No W Here Then pt. 3

Posted on March 26, 2009 in Uncategorized

One could say that the great mystical traditions teach a certain sort of blankness, as a receptivity that Lyotard recognizes and to which Heidegger’s clearing perhaps acts as a precursor. But these seem to be connective moments, maybe not entirely empty of intention and waiting. But how about what seems to be a more contemporary loss, or abandonment of body, or thought, or feeling, more akin to an involuntary shock / severance (or even imposed as in the case of Agamben’s Muselmann), maybe akin to the numbness of the ‘shock of the new’ which modernism supposed represents (or maybe it’s Benjamin’s involuntary memory which erupts through the layers of nowness) or maybe some more archaic, spasmodic shudder which has a reach from some more chthonic ranges, signals hard to decipher now, so faint, attenuated, etiolated has the relation between earth and flesh become, fallen Greek gods whose only Homeric duty now is to cause dissociation, a flattening or numbing, the only thing that can pass for blankness or emptiness; a syncope or interregnum, the (non)thing most feared by the managers of where we are now, a cause for institutional concern since now (this is not ‘now-time,’ jetzeit, presumably), is not an emptied kairos but every moment to be programmed, leaving no blank spaces (and what is childhood but the beginning blankness of us all) until the final Great Blank of death.
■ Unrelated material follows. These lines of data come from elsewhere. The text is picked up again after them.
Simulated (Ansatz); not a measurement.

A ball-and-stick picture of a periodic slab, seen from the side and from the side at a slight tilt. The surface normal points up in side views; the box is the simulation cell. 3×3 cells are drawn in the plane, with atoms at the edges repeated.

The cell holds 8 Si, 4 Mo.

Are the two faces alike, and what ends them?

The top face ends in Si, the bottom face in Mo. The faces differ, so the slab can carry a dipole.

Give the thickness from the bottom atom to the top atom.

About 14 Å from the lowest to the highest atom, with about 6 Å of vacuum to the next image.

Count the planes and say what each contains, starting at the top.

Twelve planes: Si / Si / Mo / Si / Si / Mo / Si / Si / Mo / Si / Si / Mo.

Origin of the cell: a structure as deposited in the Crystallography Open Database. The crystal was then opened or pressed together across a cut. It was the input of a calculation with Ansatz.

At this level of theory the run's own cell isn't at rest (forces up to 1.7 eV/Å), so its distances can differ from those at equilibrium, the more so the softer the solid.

In The Inner Touch: Archaeology of a Sensation, and the chapter entitled ‘The Anesthetic Animal,’ Daniel Heller-Roazen describes a contemporary ‘suffering of thinking’ which procedes by excision of feeling and even identity, minds for which the perception of bodily feelings apparently no longer exists, a mind without body: “A common insensibility, however ‘inhuman’ it may have seemed to Aristotle, has become the rule: we are all, to rewrite Musil’s famous phrase, ‘men without perceptual qualities.'”

Earlier, Heller-Roazen had written of this depersonalization phenomena:

“This may seem a strange state, and, in the course of the millennial reflection on the nature of the speaking living being in the West, there is no doubt that it is novel. But it can be said to have been in part anticipated by the tradition. One metaphysical determination of human nature now reaches its fulfillment. The animal vanishes from man: in a speaking being, thought and existence remain, at least absolved of the animal power that was the sense of life. Such an ‘absolution,’ to be sure, can seem a parody of fulfillment, but that makes it no less fulfillment of a sort.”

Thus a parade of blank faced, puppetized serial killers, school shooters, random violence, and the pursuit of the ‘X-treme’ in all areas of twentieth century life, anything to fill what seems to be an empty space which all the flotsam and jetsam of a life lived in media saturation strives to patch (“jetsam has been voluntarily cast into the sea (jettisoned) by the crew of a ship, usually in order to lighten it in an emergency; while flotsam describes goods that are floating on the water without having been thrown in deliberately, often after a shipwreck”), lives in the shadow of the ship wreck/catastrophe and disaster in slow motion.

This is the fate of fate: to be fateless:

“Are the great affects of the twentieth century, the sensible impressions discovered then and not before, not all feelings of the progressive retreat and vanishing of all feeling? The ‘poverty of experience’ (erfahrungsarmut) identified by Benjamin, the state of ‘being left empty’ (leergelassenheit) said by Heidegger to define the ‘deep boredom’ we all know, the overwhelming insomniac impression of the bare fact that ‘there is’ (il y a), described by Levinas as an absolute ‘experience of depersonalization’: these basic impressions are the fundamental feelings of a culture that has bid farewell to the primary perceptual power of the tradition. They are the affects that belong to animals who strive to think and to think about themselves with increasing might but who no longer sense that they sense, if not in perceiving at the limit, that their ailing perceptions are, in truth, of nothing and of no one.”

[….] “Some may wish to deny the fact; others may lament it as an evil of the present; still others may celebrate it as a triumph of a resilience of the mind and body unseen unti now. But the truth is that a transformation in the speaking living being poses a challenge to thought that can hardly be avoided. [….] Any ethics worthy of the name must confront the promise and the threat contained in the sensation that today we may no longer, or may not yet, sense anything at all.”

From the point of view of the Coming Machine Culture, the ability to dissociate, dis-assemble, and re-assemble body and soul will no doubt be seen as a virtue. It is already, wot!